Establishing boundaries is very necessary when parenting children. Consider the many places you and your children visit where there are guidelines, principles, laws, and more that must be adhered to. So if a parent doesn't want to give a child a sugary food item before a meal, frequent fast food establishments or let a child stay up pass bedtime often, he or she has good reason. Not every child is the same and must be managed differently based on one's personality, health, location, etc. But people who don't know all the facts, don't bother to ask questions, and avoid looking beyond their own personal experiences, jump to conclusions.

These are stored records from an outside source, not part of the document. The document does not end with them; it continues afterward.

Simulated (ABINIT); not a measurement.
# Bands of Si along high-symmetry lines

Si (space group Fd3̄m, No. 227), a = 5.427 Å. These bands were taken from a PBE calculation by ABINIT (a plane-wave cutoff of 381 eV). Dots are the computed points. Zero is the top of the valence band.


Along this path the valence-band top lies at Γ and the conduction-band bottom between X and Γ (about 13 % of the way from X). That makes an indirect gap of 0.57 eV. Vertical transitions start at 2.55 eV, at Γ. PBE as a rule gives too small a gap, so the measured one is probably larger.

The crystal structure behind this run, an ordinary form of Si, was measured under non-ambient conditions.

Children should be taught early on at home about things like: sharing, respecting others' time, not being greedy, acting responsibly and other things that will help them have a quality life in this world while still managing to get along with others. With proper teaching, children can easily adapt to a world comprised of many authority figures, workers, and others who aid, manage and build our society. However, self-indulgent, spoiled children, who are use to parents sitting at their feet and waiting on them, will not adjust well at work, home and elsewhere. While others are getting their own tools, building their own lives, and teaching others, the spoiled child (turned helpless young adult) will be at a lost searching for anyone to help him or her—good, bad or otherwise. In time, he or she will discover that not everyone is nice and couldn't care less and so back home this person goes for a pat on the head from mom or dad saying, “It's okay. They don't understand you. You are a good person. Don't worry, we will help you.” When mom and dad should really be saying, “I apologize for not teaching you well. Since you are back at home with us, here is what you need to learn or re-learn.”

 
 
Governing one's home in a way that keeps foolishness out while teaching children right from wrong is not a bad thing, so ignore voices that ignorantly say, “Oh, let kids be kids.” Telling a child “No” shouldn't be a problem and if it is then a parent needs to ask his or herself, “Why is this an issue for me?” Then make some changes. But for some parents who grew up with lack, they don't want to address the errors of their ways. They also don't fully realize that going from a lifestyle of not having to too much giving isn't going to make their children necessarily better people in the long-run. There are many once spoiled children who grow up to be selfish and the following happens to them as a result: divorced multiple times, in and out of jail, homeless off and on, abusive, addicted to substances, unemployed often, and more because they just don't understand that people aren't going to bend over backwards for them and that the majority of society dislikes greedy, selfish people.

Friday

Your Child's Eyes Will One Day Awaken to Your Truth

Most mothers recognize many of the obvious signs that a child is developing in his or her mind, body and spirit. But what some don't see is that awakening that takes place over time. The kind of enlightenment that happens with a child when he or she wants to know more about parents beyond what they say to them and do. In the following examples, you will notice how a child reaches a point in his or her life when parents aren't what they appear to be. A tween discovers daddy is not the man that he or she was told he was by family members. This tween starts connecting the dots and sees that lies have been told for years about daddy's profession—no wonder he was often absent, he had been serving time. A child gets a strange feeling about mom, the kind that makes her just stare at her parent for a long time without saying anything. In time, she notices that mom is troubled—something is wrong with her. Then there is a teen who sees beyond smiles, laughs, gifts, and compliments from parents, he begins to see that his parents are really not that nice. They are mean toward each other and others. At times, they pop pills, drink and do other things to make them feel good.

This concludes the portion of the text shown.